'Horizon' is streaming and is awesome
Why watch one western when you can watch the western that’s all the westerns?
The plan was a Horizon summer. “A Two-Part Theatrical Event,” the posters promised. Horizon: An American Saga—Chapter 1 would arrive on June 28, with Chapter 2 only two months later. Kevin Costner — producer, director, co-writer, co-star — put up his own money for this magnum opus. The first film was three hours. Two more chapters were planned.
Chapter 1 flopped. Chapter 2 got delayed, with no new proper release date in sight. The unfinished Chapter 3 needs money fast. Chapter 4, who knows?

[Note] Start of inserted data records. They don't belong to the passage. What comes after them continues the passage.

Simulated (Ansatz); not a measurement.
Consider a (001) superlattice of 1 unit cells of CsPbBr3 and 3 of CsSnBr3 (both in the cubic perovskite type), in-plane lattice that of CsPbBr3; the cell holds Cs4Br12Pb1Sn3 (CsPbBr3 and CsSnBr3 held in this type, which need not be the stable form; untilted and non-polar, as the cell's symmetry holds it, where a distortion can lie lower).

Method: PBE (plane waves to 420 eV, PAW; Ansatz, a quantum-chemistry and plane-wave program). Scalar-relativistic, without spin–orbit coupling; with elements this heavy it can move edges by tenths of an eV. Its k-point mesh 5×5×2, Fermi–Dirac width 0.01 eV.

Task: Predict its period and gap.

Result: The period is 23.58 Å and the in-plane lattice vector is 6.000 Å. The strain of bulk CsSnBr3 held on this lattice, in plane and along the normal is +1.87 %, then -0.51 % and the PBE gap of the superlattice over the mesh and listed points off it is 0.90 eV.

This whole insane doomed dream of Horizon is, in fact, the story of an insane doomed dream called Horizon. That’s the name of the town Out West which multiple characters circle in Chapter 1. The place is a false promise, located deep in Apache territory, advertised by men who’ve never been there. Two bloodbaths baptize the land in the first hour. Building the settlement is a suicidal act of madness — not to mention a robbery. Yet people keep trying.
So. Many. People. If you’ve seen the press photos of stars Sienna Miller and Sam Worthington looking way too pretty, know that they occupy just one small quadrant of Horizon’s vast space. The film begins with a couple prologues, which could be overlapping frontier origin myths. White men (and a boy) survey Indigenous land. The locals fight back. A wanderer arrives later, finding an empty place with nothing but possibility and corpses. After a passage of time (weeks or months can pass in a single edit), we see Horizon risen into a modest community. Then a large Apache attack scalds the population.
In the aftermath of that horrific battle, Horizon reveals its cleverness. The Cavalry arrives, and does not immediately set off to defeat the attackers. Quite the opposite. Worthington’s officer thinks the settlers are idiots, and advises the survivors to leave. Meanwhile, the massacre causes a deep rift within a local tribe, which is torn between sage elders (pacifists? cowards?) and young upstarts fighting Manifest Destiny.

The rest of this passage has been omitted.